Receiving Pipeline Results on the Client

Usually jobs make use of distributed data Sinks to output results, in order to not bottleneck the process for massive datasets. While this is efficient, it’s not always convenient.

For certain jobs, especially batch ones, which produce a reasonably small amount of output, some clients would prefer to get results directly, at the point where they have submitted the job.

In order to make this happen Jet implements reactive style Observables, which can be used in the following way:

HazelcastInstance hz = Hazelcast.bootstrappedInstance();
JetService jet = hz.getJet();
Observable<Long> observable = jet.newObservable();
observable.addObserver(System.out::println);

Pipeline pipeline = Pipeline.create();
pipeline.readFrom(TestSources.items(0L, 1L, 2L, 3L, 4L))
        .writeTo(Sinks.observable(observable));

jet.newJob(pipeline).join();

observable.destroy();

As we can see Observables can be obtained from any Hazelcast member or client. An Observable can be observed by registering Observers on it , which are basically callbacks for handling results, errors and completion events. Handling errors and completion is optional. In order to make sure that no results are lost it is recommended that the Observers are registered with their Observables before Job submission.

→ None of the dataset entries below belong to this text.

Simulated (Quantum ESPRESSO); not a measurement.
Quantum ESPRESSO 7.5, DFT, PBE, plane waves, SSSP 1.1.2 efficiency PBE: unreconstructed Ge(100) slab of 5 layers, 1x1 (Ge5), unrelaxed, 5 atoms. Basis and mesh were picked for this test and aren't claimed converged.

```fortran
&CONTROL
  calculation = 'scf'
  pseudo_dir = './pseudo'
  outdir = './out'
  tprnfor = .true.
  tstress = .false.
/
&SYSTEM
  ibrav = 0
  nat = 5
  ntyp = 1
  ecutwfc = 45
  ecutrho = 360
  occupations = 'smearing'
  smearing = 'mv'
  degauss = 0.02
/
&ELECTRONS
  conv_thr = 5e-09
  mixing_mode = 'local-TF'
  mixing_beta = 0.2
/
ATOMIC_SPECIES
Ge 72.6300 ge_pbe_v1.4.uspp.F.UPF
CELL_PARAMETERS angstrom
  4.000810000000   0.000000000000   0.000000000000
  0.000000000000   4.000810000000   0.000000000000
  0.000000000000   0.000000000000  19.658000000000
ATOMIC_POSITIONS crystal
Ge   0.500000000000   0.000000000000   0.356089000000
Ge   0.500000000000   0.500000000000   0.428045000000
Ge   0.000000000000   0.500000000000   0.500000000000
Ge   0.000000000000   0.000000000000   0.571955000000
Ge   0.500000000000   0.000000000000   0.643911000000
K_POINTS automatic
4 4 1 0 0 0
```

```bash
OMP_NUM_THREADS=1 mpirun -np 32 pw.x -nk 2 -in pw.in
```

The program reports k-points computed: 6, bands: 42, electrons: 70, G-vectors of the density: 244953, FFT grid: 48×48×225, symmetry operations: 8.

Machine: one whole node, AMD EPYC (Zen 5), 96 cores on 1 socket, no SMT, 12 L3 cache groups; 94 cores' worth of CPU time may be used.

Due to their reactive nature Observers and Observables work both in batch and streaming jobs, but for batch jobs they have even more convenient ways to be used.

They can for example be iterated over, without needing to register any explicit Observers up-front. They can even be converted into a Future form, with a build in transformation function for the results. For example just counting the results and printing the count is as simple as:

HazelcastInstance hz = Hazelcast.bootstrappedInstance();
JetService jet = hz.getJet();
Observable<Long> observable = jet.getObservable("results");

Pipeline pipeline = Pipeline.create();
pipeline.readFrom(TestSources.items(0L, 1L, 2L, 3L, 4L))
        .writeTo(Sinks.observable("results"));

observable.toFuture(Stream::count).thenAccept(System.out::println);
jet.newJob(pipeline).join();

observable.destroy();

Clean-up

Observables are backed by Ringbuffers stored in the cluster which should be cleaned up by the client, once they are no longer necessary. They have a destroy() method which does just that. If the Observable isn’t destroyed, its memory will be leaked in the cluster forever.

In case the client crashes, or looses track of its Observables for any reason it’s still possible to identify all live instances, by using JetService.getObservables() and then the ones no longer needed can be cleaned-up via their destroy methods.